I have a large web application idea that I would like to work on, which will require secure database interactions, file creation and editing abilities, speed, and output html. It needs to be able to run on a webhost, not a self-run server. What would be the best programming language to use to create it? I am not looking for 'easiest', I am looking for the most useful for the type of web application I wish to develop.
EDIT:
It needs to be able to run on linux.
My pick would be ASP. NET MVC platform with Razor in-line syntax and C# for your code.

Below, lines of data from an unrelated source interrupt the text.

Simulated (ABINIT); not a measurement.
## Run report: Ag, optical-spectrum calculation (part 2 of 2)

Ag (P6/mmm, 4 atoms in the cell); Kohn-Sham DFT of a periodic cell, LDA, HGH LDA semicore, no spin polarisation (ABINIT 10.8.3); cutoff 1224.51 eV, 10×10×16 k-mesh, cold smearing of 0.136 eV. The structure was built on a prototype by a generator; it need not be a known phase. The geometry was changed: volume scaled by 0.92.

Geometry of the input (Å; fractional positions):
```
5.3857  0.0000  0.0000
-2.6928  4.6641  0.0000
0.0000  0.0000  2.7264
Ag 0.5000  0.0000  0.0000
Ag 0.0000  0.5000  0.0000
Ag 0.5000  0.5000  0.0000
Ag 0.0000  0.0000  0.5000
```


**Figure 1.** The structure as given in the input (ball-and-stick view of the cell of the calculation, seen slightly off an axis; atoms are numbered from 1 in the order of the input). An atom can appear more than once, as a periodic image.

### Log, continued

.NET ticks all your boxes, plus it has a humongous community, lots of help resources, tutorials etc. online; probably the best coding tool out there (Visual Studio 2010), easy to integrate with cutting-edge stuff like html5, jQuery, CSS3, AJAX etc.
ASP.NET is Microsoft technology, hence you will need to develop on Windows (anything from XP and above will do). C# uses similar syntax to JAVA. Razor is new and fairly easy to use. .NET works very well with most databases and you can even manage both your code and database in the same tool (Visual Studio) depending on which DBMS you'll go for.
And I guess the biggest argument, as Matteo Mosca pointed out is that this very site was built using ASP .NET MVC and, in my opinion, it does its job pretty well.
Please define "webhost". For a lot of people, that means "PHP hoster", and that sort of limits your choice of languages to 1.
For a large webapp, I would definitely take something that runs on the JVM (assuming that your definition of "webhost" includes some shop that accepts .war files for hosting - I usually self-host on virtual machines and run the Play Framework because it is so much easier). On the JVM, you have a choice of frameworks and languages - and again check out Play - and here it starts depending on language skills, specific needs, etcetera. Scala would, for a large app, definitely be on my shortlist these days.
Note that I say "JVM", not "Java". I think the JVM ecosystem rocks - you will probably find a site that takes the standard .war file format to host, if you need a library it is usually there, performance is top-of-the-line. Java as a programming language is so-so, but luckily there is choice these days.
Also, a lot depends on your skills, your preferences, etcetera. I'd say that Python, Perl, Ruby, C# all are very viable languages to build large websites. What development languages do you prefer? At the end of the day, that's a big factor in speed and ease of developement...
I personally would recommend a good structured project (n-layer approach, use of an ORM, etc) under .net 4.0, with the goodness of C# and the Mvc framework (version 3) for the UI part.
If you had bad experiences with .net web forms and you think that sucks, you're right. But the MVC framework is something else, built on the RoR approach.
That's just what I'd use anyway. Consider the power of the features of C# 4.0 (dynamic, linq, generics, etc), the fact that you will be using Visual Studio (which is commonly recognised as the best development ide around) and the great number of free components that are now available, and recently even easy to obtain and use thanks to NuGet package manager.
To give you a great example of a site made with asp.net Mvc - you are on such site right now. Stack Overflow and all the stack exchange sites are built on Asp.net Mvc, if I remember correctly. If not, somebody correct this.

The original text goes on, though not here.